By Yurii C. Ramos*

“The Athenian admits that a government thus limited by law may  not be ideally the best; if a man could be found without the limitations of human ignorance and self-interest, it would be wrong to subject him to law, for no law has higher authority than knowledge.  But the possibility of finding such a ruler is not great; he is to be  found, if at all, only in the proverbial age of Kronos, when men are said to have been ruled by semidivine beings higher than themselves. Hence we must exclude the sovereignty of men from our  city; the best we can do in the present age is to imitate the ordered  life of that legendary era and make law our sovereign.”
-Glenn R. Morrow, Plato’s Cretan City[**]



      One question the Judicial and Bar Council (JBC) often asks those vying for the position of Supreme Court Associate Justice is whether the candidate, if appointed, would exercise judicial activism or judicial restraint.[1]  During the June 2019 JBC interviews, then Chief Justice Lucas Bersamin would ask candidates for their understanding of the terms judicial activism and judicial restraint and ask if they consider themselves a textualist. Associate Justice Noel Tijam, on the other hand, would ask the candidates for their understanding of the phrase “the living constitution.”

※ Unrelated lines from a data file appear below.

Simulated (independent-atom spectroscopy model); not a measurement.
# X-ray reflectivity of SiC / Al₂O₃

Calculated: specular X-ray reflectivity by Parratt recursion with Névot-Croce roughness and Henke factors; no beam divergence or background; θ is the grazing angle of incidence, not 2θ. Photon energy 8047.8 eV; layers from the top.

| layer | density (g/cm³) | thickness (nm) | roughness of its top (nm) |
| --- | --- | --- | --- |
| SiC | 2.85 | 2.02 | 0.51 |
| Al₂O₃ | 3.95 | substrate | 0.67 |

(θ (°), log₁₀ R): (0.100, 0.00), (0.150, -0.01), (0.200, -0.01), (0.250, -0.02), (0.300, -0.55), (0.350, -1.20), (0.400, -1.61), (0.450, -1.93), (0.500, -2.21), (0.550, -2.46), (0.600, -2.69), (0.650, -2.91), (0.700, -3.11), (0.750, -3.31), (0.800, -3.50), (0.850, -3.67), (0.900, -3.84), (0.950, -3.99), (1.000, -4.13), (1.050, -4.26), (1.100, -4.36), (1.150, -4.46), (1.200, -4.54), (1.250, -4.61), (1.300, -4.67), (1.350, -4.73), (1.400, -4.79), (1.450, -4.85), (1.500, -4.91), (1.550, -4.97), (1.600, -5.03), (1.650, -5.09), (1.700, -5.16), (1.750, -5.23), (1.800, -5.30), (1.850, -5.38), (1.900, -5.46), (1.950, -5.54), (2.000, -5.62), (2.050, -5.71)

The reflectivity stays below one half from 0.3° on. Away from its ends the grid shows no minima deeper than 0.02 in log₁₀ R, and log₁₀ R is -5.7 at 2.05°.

      In the United States, the Senate Judiciary Committee asks a similar line of questions during confirmation hearings of nominees to the U.S. Supreme Court. The Committee would ask nominees if they believe in the notion of a “living constitution”. The late U.S. Supreme Court Justice William Rehnquist explains why choosing the “living constitution” (over originalism) is prudent in this situation:

      At least one of the more than half-dozen persons nominated during the past decade to be an Associate Justice of the Supreme Court of the United States has been asked by the Senate Judiciary Committee at his confirmation hearings whether he believed in a living Constitution. It is not an easy question to answer; the phrase “living Constitution” has about it a teasing imprecision that makes it a coat of many colors.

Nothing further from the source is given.